Recent comments in /f/MachineLearning

jostmey t1_j4vmqcs wrote

A deep neural network trained by backpropagation will converge to a local minimum if you use gradient descent or even stochastic gradient descent. However, there are many components added to a deep neural network like dropout and batch normalization, which as far as I know, do not come with convergence guarantees.

There are no guarantees about finding a global minimum

1

tdgros t1_j4vipol wrote

if the two cameras are rigidly fixed, then you can calibrate them like one calibrates a stereo pair, and at least align the orientation and intrinsics. The points very far from the camera will be well aligned, the ones very close will remain unaligned.

The calibration process will involve you pointing positions by hand, but the maths for the correction is very very simple after that.

5

nmkd t1_j4vh7cl wrote

Okay, in that case, I'll try to be a bit more helpful lol.

I think you absolutely need to use something like YOLO for object identification/classification.

  • Humans and animals are warmer than the environment

  • Cars and other vehicles are warmer than the environment

  • Glass blocks IR but not visible light

You could get the overall "look" with just image-based networks, but to make it really convincing (more like COD's thermal vision) you need classification in order to make objects look hot that are supposed to be hot.

1

kingdroopa OP t1_j4vguxt wrote

The GAN models I've tested are based on the 'unaligned' approach (e.g. CycleGAN). I still have not tested to cut and resize the images, to make them show the same region. My immediate thought would be that the top-and-bottom of both images might dissapear, but perhaps its ok still?

1

BlazeObsidian t1_j4vc61q wrote

That depends on the extent to which the pixel information is misaligned I think. If cropping your images is not a solution and a large portion of your images have this issue, the model wouldn't be able to generate the right pixel information for the misaligned sections. But it's worth giving a try with Palette if the misalignment is not significant.

2

BlazeObsidian t1_j4var74 wrote

Sorry, I was wrong. Modern deep VAE's can match SOTA GAN model performance for img superresolution(https://arxiv.org/abs/2203.09445) but I don't have evidence for recoloring.

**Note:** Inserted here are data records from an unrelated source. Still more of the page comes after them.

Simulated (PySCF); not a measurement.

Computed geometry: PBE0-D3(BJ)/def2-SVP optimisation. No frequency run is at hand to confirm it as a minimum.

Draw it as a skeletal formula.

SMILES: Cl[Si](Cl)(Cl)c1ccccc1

But diffusion models are shown to outperform GAN's on multiple img-to-img translation tasks. Eg:- https://deepai.org/publication/palette-image-to-image-diffusion-models

You could probably reframe your problem as an image colorization task:- https://paperswithcode.com/task/colorization and the SOTA is still Palette linked above

1

JacksOngoingPresence t1_j4v9jh4 wrote

There isn't much difference between "Simply 👍/👎" and "scale of 1-5". They will probably give ~same results. I understand first one as {0, 1} and second as {0, ... , 1}. It's just the question of resolution. the 1-5 thing will most likely give you faster convergence, but it can also f you up if some of your data gets mislabeled. Since it's easier to make mistakes with high resolution.

But in a limit, if you take 1 million different people and ask them to asses your model in a binary fashion, or on a scale of 1 to 10, and then average out results, you will get the same thing. It's just from a human perspective, it's easier to asses things as yes-no. (e.g., "did you like this new movie?" vs "how would you rate this movie on a scale from 1 to 10?"). But from computer's perspective, ML wants that label to be as close to its true value as possible.

2

Anjum48 t1_j4v8mpm wrote

+1 for UNets. Since IR will be a single channel you could use a single class semantic segmentation-type model (i.e. a UNet with a 1-channel output passed through a sigmoid). Something like this would get you started:

model = sm.Unet('resnet34', classes=1, activation='sigmoid') 

Edit: Forgot the link for the package I'm referencing: https://github.com/qubvel/segmentation_models

Many of the most popular encoders/backbones are implemented in that package

Edit 2: Is the FOV important? If you could resize the images so that the RGB & IR FOV are equivalent then that would make things a lot simpler

4